1878: Ivan Kovalsky, nihilist martyr


London Times, Aug. 26, 1878.

On this date in 1878,* Odessa nihilist Ivan Kovalsky was shot by directive of a military tribunal.

A “propaganda of the deed” type, Kovalsky advocated and practiced armed resistance to what one of his leaflets called “this vile government.” When tsarist police raided his printing press in January 1878, Kovalsky dramatically fought back with a revolver and a dagger while his comrades destroyed documents.

They did not slay a policeman in the process of repelling arrest, so the harsh decision to shoot Kovalsky for resisting made him a wholly political martyr — actually one of the very first in Russia’s running internal battle against her revolutionaries.

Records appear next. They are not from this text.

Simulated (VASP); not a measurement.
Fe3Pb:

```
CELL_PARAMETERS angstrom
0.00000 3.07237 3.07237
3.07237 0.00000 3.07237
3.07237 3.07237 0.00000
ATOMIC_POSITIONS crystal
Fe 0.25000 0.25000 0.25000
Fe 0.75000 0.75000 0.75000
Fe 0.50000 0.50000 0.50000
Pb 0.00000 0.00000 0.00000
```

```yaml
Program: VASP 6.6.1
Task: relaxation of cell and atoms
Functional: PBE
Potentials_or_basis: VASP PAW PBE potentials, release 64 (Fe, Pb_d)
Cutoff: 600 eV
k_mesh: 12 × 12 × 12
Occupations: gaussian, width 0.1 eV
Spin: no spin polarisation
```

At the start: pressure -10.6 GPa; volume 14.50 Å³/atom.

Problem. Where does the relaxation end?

Two days later, secret police general Nikolai Mezentsov was daggered to death disembarking a carriage in broad daylight by Sergei Stepniak-Kravchinsky, leaving propaganda of the word to match that of his bloody deed: a manifesto titled “Death for Death” and dedicated “to the memory of Martyr Ivan Martynovich Kovalsky, shot by the secret police for defending his freedom”:

The chief of gendarmes, the leader of a gang that has all of Russia under its heel, has been killed. Few have not guessed whose hands dealt the fatal blow. But in order to avoid any confusion, we announce for general information that gendarme chief Adjutant General Mezentsov was in fact killed by us, revolutionary socialists … We tried the perpetrators and inciters of the brutalities done to us. The trial was as just as the ideas we are defending. This trial found Adjutant General Mezentsov deserving of death for his villainous deeds against us, and the sentence was carried out on Mikhailovsky Square on the morning of August 4, 1878. (Source)

The murderer successfully fled the scene and escaped into exile where he founded the Anglo-American Society of Friends of Russian Freedom and wrote widely on his estranged homeland.

* Gregorian date. The date in Russia, still on the Julian calendar at the time, was August 2.

** Submitted without comment: Stepniak’s interview in exile describing the escape from the assassination, which he attributed to “one of my friends”:

My friend rushed upon the General, stabbed him with a knife, and jumped into a carriage which was waiting for him. As you may imagine, the comrade who drove lashed the horse furiously, for rapid flight was the only alternative to being hung. Nevertheless, my friend the assassin took the whip out of the driver’s hand, saying ‘Don’t lash him, the animal is doing what he can.’ And my friend was afterwards pleased with himself for having felt this pity, for he said to himself, ‘After all, I am not altogether a bad fellow.'”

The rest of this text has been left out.